M
M
Mr_Ares2021-11-20 01:09:29
Python
Mr_Ares, 2021-11-20 01:09:29

Why do aiohttp.get requests from one application return a 429 error, but not from multiple applications?

The task of the program is to get all links to files from the site with articles, but the server has a limit on the number of requests, after a certain number of requests, the response is 429 (too many requests).
When I wrote the code, there was 1 session at the beginning and I noticed that if I run this program several times, that is, create several sessions, each of which will be launched in a separate program, then errors do not come (I launched 5 programs, therefore 5 sessions). Rewrote the program to create multiple sessions in one program. I left the delays for the number of requests per session the same, I make 5 requests and wait 3 seconds. And here I met with a problem!

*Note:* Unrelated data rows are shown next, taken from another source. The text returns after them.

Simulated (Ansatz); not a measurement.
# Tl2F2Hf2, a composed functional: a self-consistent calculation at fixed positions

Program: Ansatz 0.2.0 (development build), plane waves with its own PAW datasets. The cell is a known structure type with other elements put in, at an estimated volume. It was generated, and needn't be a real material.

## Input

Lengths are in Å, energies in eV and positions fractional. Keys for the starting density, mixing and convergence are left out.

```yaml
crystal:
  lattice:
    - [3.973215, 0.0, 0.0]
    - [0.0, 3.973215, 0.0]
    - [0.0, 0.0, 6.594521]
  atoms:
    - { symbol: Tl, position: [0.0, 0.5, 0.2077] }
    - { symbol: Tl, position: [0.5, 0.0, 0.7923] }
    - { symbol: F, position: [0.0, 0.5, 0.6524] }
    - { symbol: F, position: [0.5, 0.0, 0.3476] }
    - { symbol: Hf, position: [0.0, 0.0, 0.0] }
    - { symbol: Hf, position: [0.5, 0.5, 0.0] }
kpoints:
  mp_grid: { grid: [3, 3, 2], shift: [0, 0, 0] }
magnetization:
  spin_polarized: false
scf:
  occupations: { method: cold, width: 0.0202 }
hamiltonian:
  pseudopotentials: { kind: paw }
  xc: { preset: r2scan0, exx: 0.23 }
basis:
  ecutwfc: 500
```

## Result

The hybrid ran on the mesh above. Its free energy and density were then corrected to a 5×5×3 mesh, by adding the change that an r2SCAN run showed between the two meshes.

Everything works fine with 2 sessions, but if you create more than 2 sessions, then 429 responses start coming. Moreover, if this program with 2 sessions is run several times, then everything works just as well. That is, if I make requests from one running code with 3 sessions or more, errors begin to come, and if I run this code with 2 sessions several times, let's say 3, then no errors come, although 6 sessions are running (3 programs of 2 sessions).

I want to know why it works this way and how to fix it so that I can run all sessions from one application.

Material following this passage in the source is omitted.